Most importantly, though, Cowling’s conservatism is Christian—a sober fidelity to English Christian culture. He sees that the decline of Christian belief and the disintegration of the social authority of the state-church accommodation have been ruinous to “the historic English personality” and have “flooded the providential causeway which divides dignity and cosmic confidence from hopelessness, boredom, and despair.” And since this is the moral concern with which his history is engaged, his intellectual alliances and enmities are not necessarily at the beck of his personal loyalties and aversions. When, at the end of his history, he lists the figures he has discussed for whom “the reader will detect anything resembling sympathy,” he does not simply name fellow conservatives. He mentions, for instance, the resolutely socialist theologian John Milbank because Milbank is so blithely uncompromising an enemy of modernity, as unwilling as Cowling to grant secularity any of the intellectual, moral, or historical claims it makes for itself. At the same time Roger Scruton, whom an inattentive reader might expect to appear in the same company, is excluded from it, and is treated earlier in the text as, in some sense, an accomplice of that “post-Christian consensus” upon which Cowling’s trilogy pronounces so damning a verdict.

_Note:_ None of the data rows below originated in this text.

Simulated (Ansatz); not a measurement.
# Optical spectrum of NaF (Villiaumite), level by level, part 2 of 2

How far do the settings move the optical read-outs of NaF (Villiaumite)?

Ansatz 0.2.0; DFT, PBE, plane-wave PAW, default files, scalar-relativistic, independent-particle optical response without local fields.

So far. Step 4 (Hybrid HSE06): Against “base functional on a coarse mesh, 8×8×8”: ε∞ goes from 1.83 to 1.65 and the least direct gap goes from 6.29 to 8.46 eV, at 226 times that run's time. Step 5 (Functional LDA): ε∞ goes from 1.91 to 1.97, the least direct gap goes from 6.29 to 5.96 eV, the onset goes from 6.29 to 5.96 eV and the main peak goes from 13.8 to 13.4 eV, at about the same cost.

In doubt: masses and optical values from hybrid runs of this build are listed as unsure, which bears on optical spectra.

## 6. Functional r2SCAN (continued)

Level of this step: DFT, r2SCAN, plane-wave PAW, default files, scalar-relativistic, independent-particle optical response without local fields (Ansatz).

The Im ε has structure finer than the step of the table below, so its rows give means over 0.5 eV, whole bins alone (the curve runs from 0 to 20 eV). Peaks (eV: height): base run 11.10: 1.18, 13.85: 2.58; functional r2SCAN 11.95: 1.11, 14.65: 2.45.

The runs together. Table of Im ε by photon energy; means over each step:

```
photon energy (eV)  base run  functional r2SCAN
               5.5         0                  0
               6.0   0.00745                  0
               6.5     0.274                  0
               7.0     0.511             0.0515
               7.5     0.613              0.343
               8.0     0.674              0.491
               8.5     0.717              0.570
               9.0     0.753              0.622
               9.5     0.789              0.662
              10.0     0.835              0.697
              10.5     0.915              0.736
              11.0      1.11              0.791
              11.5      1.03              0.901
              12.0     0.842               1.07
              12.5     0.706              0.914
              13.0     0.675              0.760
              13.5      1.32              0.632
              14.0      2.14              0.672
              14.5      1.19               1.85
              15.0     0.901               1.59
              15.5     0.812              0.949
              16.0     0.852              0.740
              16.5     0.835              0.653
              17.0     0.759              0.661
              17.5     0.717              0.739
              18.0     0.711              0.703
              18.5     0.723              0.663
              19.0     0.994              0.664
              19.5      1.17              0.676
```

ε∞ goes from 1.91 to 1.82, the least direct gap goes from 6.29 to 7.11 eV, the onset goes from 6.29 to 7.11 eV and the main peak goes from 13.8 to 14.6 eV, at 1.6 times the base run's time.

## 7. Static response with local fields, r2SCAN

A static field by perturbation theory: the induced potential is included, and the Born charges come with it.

That verdict, incidentally, is one not so much of apostasy as of heresy. It may be the case, Cowling believes, that the Christian epoch has descended deep into its twilight and that when the sun rises again it will be—at least in England—upon a world evacuated of transcendence, but he refuses to concede that this is a result of natural necessity, advances in cultural rationality, social progress, or (certainly) “enlightenment.” In fact, Cowling treats belief in progress as itself little more than a sordid superstition, and he excels at exposing the secret little fideisms (many of them parasitic on religious habits of speech and thought) that inform the minds of “advanced” thinkers and the rhetoric of triumphalist secularism. Religion cannot be escaped, he argues, even if Christianity is now in retreat, and “whatever post-Christian and anti-Christian thinkers may have thought they were doing, they were in fact contributing to a transformation within religion.”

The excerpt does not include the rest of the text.